A Grammy Winner’s Dream of Protecting Animals: Diane Warren and the Dian Fossey Gorilla Fund

Posted on November 30, 2020 at 8:00 am

Diane Warren has won Grammy, Golden Globe, and Emmy awards. She has received eleven Oscar nominations and three consecutive Songwriter of the Year Billboard awards, and is in the Songwriters Hall of Fame. Her songs have been sung by Celine Dion, Barbra Streisand, Cher, Beyonce, and Lady Gaga.

Equal to her passion for music is her passion for animals. And both come together in her beautiful new song from “The One and Only Ivan,” which she has donated for Giving Tuesday to the Dian Fossey Gorilla Fund International. In addition, Ms. Warren is matching funds raised during the Giving Tuesday campaign, up to a total of $20,000.

GivingTuesday is a global generosity movement, held annually the Tuesday after Thanksgiving, falling this year on December 1.

“Free” was performed by Charlie Puth for Disney’s 2020 film, “The One and Only Ivan.”
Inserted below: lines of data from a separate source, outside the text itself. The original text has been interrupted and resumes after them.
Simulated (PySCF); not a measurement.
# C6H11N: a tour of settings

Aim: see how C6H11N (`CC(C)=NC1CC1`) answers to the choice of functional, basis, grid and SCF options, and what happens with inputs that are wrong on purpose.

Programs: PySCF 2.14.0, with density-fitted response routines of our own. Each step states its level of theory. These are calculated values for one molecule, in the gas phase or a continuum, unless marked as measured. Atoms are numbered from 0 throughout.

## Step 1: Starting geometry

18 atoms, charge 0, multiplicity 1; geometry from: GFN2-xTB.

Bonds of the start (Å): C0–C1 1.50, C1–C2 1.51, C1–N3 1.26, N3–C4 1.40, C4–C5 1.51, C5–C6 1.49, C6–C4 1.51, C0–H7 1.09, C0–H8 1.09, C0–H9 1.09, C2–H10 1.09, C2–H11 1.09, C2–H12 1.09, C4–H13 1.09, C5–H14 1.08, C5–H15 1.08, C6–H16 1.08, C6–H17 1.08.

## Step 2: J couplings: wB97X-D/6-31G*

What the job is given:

“We are thrilled to work with Diane Warren to help spread awareness about the plight facing gorillas,” says Stoinski. “There are just over 1,000 mountain gorillas left, and we are working to bring them and their close cousins, the critically endangered Grauer’s gorillas, back from the brink of extinction.”

“The Fossey Fund is doing amazing work to protect these important species,” says Warren. “Mountain gorillas are one of the world’s few conservation success stories, and I am honored to be part of the Fossey Fund’s work to protect the gorillas and their habitat and to help the people who share their forest home.”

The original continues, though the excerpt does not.